The problem with preforking Python network servers
I've been thinking about ways around the practical cost of forking in Python. There's two common alternatives: preforking servers and threads in general. However, both of them have issues that make me unhappy with them.
The best setup for a preforking SCGI server is a central dispatcher that
parcels new connections out to a pool of worker processes; this requires
the ability to pass file descriptors to other processes. While Unix can
do this (with
SCM_RIGHTS messages over Unix domain sockets), Python
doesn't support this part of the Unix sockets API.
This leaves you with the preforked workers all sitting around waiting
select() for a new SCGI connection or instructions from the master
process (such as 'please exit now'). When a new SCGI connection comes
in, all of them wake up in a thundering herd; one of them wins the
accept() the new connection and everyone else goes back to
select() to wait. The more worker processes, the bigger the herd.

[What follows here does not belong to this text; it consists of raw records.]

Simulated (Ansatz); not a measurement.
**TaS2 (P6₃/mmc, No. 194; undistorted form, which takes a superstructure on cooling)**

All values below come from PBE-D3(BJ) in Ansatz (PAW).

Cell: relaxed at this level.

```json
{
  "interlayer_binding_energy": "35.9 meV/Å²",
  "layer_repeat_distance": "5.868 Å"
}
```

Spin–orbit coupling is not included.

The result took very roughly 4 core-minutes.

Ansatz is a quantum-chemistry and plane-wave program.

Pragmatically the thundering herd issue is unlikely to be noticed on a modern computer, partly because you don't want to run that many worker processes anyways. But its mere existence annoys me, and the lack of a central dispatcher means that you have to pre-start all the workers and can't start and stop them based on connection flux. (This has a silver lining: just starting a fixed number of workers and keeping them running is less code.)
I may still code a preforking version of the SCGI server just to see how it goes and for the experience, but I suspect I'm not going to run it in production. Systems speed up, but unappetizing code is forever.
The problems with threads
There are several annoyances with threads:
- I'd lose process isolation, so a code bug could rapidly contaminate the entire SCGI server.
- This isn't a good match for Python threads because my SCGI server is mostly CPU bound.
- due to the Linux NPTL thread issue the process would use up a lot of virtual memory, and it just makes me twitchy to see my SCGI server sitting around using many megabytes of virtual memory.
I could do a threaded or thread-pool based SCGI server, but I'd be left with the feeling that it was a big hack. It'd barely be a step up from a single-threaded server that only handled one connection at a time. (There's some disk IO and network IO that multiple threads might be able to take advantage, but probably not too much. Unfortunately measuring true parallelism opportunities is a bit tricky.)